Extracting Highlights, Notes, and Comments from Annotated PDFs
You've read a PDF carefully, highlighted the passages that matter, scribbled notes in the margins, and now you want those annotations somewhere you can search and reuse them. They shouldn't be locked up in the PDF — they should be in your notes system, your reading app, or your knowledge base.
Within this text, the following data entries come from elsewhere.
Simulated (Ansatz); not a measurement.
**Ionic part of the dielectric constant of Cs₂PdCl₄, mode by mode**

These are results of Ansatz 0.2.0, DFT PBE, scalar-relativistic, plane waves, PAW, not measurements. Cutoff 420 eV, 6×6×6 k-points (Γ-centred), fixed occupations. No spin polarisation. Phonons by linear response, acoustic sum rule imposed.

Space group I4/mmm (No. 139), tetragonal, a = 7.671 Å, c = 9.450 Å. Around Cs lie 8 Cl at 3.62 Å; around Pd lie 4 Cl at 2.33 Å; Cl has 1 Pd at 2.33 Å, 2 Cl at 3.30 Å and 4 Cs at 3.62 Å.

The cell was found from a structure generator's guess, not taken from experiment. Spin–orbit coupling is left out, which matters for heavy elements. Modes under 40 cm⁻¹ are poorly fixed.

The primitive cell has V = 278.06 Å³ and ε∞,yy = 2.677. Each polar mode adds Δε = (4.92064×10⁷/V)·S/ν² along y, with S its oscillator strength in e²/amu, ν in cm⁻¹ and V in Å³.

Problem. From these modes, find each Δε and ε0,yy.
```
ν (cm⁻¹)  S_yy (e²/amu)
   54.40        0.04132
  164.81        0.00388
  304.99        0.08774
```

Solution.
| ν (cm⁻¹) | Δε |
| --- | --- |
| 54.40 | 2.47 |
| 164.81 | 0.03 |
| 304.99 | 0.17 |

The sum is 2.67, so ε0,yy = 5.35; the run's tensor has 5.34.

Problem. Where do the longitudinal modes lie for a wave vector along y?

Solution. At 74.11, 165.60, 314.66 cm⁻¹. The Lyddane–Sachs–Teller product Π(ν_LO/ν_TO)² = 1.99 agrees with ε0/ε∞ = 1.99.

PDF annotations are surprisingly extractable. The PDF format stores them as structured objects separate from the page content, which means a few lines of code can pull them out cleanly. This guide walks through what annotation types exist, what tools extract them, and how to turn them into something useful downstream.
Annotation types
A PDF can contain a long list of annotation types. The ones that actually carry user content:
- Highlight — colored overlay on a region of text. The annotation includes the highlighted text and an optional comment.
- Underline — same as highlight but with an underline instead of a fill.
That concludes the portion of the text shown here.